1. The Board of Directors has to exercise strategic oversight over business operations while directly measuring and rewarding management’s performance. Simultaneously the Board has to ensure compliance with the legal framework, integrity of financial accounting and reporting systems and credibility in the eyes of the stakeholders through proper and timely disclosures.

2. Board’s responsibilities inherently demand the exercise of judgment. Therefore the Board necessarily has to be vested with a reasonable level of discretion. While corporate governance may comprise of both legal and behavioral norms, no written set of rules or laws can contemplate every situation that a director or the board collectively may find itself in. Besides, existence of written norms in itself cannot prevent a director from abusing his position while going through the motions of proper deliberation prescribed by written norms. Therefore behavioural norms that include informed and deliberative decision making, division of authority, monitoring of management and even handed performance of duties owed to the company as well as the shareholders are equally important.

3. However in a situation where companies have grown in size and have large public interest potential, it is important to prescribe an appropriate basic framework that needs to be complied with by all companies without sacrificing the basic requirement of allowing exercise of discretion and business judgment in the interest of the company and the stakeholders. The liability of compliance has to be seen in context of the common law framework prevalent in the country along with a wide variety of ownership structures including family run or controlled or otherwise closely held companies.

 

Board of Directors

4. Obligation to constitute a Board of Directors :-

4.1 The Board of Directors of a company is central to its decision making and governance process. Its liability to ensure compliance with the law underpins the corporate governance structure in a company, the aspirations of the promoters and the rights of stakeholders, all of which get articulated through the actions of the Board. There should be an obligation on the part of a Company to constitute and maintain a Board of Directors as per the provisions of the law and to disclose particulars of the Directors so appointed in the public domain through statutory filing of information.

4.2 Such obligation should extend to the accuracy of the information and its being updated regularly as well as on occurrence of specific events such as appointment, resignation, removal or any change in prescribed particulars of Directors.

Minimum and Maximum Number of Directors

5.1 Law should provide for minimum number of directors necessary for various classes of companies. The present prescribed requirement is considered adequate. However new kinds of companies will evolve to keep pace with emerging business requirements. Law should therefore include an enabling provision to prescribe specific categories of companies for which a different minimum number may be laid down

5.2 The obligation of maintaining the required minimum number of directors on the Board should be that of the Company

5.3 There need not be any limit to the maximum numbers of directors that a Company may have. Limit to maximum number of directors should be decided by the company by/in the Articles of Association.
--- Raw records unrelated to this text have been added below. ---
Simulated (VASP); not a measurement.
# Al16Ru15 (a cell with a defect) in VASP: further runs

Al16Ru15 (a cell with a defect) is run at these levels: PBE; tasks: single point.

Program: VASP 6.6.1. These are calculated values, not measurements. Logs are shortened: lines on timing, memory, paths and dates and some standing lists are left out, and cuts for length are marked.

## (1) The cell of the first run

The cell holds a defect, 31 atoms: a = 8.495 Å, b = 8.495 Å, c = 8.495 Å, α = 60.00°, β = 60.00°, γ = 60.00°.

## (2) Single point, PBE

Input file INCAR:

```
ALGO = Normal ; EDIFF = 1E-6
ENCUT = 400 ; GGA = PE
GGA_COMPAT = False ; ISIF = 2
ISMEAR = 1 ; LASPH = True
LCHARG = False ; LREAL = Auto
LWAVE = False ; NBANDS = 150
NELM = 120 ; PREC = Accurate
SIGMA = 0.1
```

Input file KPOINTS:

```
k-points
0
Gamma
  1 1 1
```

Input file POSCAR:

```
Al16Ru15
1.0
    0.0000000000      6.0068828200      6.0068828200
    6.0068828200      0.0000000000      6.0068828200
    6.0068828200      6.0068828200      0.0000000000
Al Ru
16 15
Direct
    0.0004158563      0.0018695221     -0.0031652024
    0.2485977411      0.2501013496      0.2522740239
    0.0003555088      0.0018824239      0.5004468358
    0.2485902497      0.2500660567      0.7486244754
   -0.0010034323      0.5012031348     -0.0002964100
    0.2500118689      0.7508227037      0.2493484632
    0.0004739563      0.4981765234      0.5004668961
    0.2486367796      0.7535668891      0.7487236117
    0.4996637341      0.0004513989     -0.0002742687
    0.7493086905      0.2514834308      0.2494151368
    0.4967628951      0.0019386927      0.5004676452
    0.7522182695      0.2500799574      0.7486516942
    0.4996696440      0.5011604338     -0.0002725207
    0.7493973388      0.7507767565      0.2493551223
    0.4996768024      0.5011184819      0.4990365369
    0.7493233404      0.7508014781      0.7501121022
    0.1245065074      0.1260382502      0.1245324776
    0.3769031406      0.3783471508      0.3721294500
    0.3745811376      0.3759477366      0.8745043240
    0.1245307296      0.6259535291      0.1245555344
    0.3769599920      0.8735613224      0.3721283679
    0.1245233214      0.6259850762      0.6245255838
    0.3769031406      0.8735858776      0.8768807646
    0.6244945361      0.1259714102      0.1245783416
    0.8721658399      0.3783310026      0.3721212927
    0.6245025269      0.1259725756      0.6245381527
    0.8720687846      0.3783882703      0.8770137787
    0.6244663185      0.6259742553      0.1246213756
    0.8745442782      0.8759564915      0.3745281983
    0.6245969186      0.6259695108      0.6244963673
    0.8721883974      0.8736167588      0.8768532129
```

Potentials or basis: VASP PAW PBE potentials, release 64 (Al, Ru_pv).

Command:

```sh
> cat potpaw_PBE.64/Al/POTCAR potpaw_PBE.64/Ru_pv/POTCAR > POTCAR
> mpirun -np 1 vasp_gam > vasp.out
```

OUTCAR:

5.4 Every Company should have at least one director resident in India to ensure availability in case any issue arises with regard to the accountability of the Board.

Manner of appointment, removal and resignation of Directors

6.1 The ultimate responsibility to appoint/remove directors should be that of the Company (Shareholders). If the Directors themselves are legally disqualified to hold directorships, they should have an equal responsibility for disclosing the fact and reasons for their disqualification.

6.2 Government should not intervene in the process of appointment and removal of Directors in non-Government companies. It is important that role and powers of Government, under the present provisions to intervene in appointment of Directors be reviewed and revised, vesting the responsibility on the shareholders of the company.

6.3 Presently, as per the provisions of Schedule XIII to the Companies Act, it is necessary to obtain the approval of the Central Government for appointing a person who is not resident in India, i.e. a person who has not been staying in India for a continuous period of not less than 12 months immediately preceding the date of his appointment as a managerial person.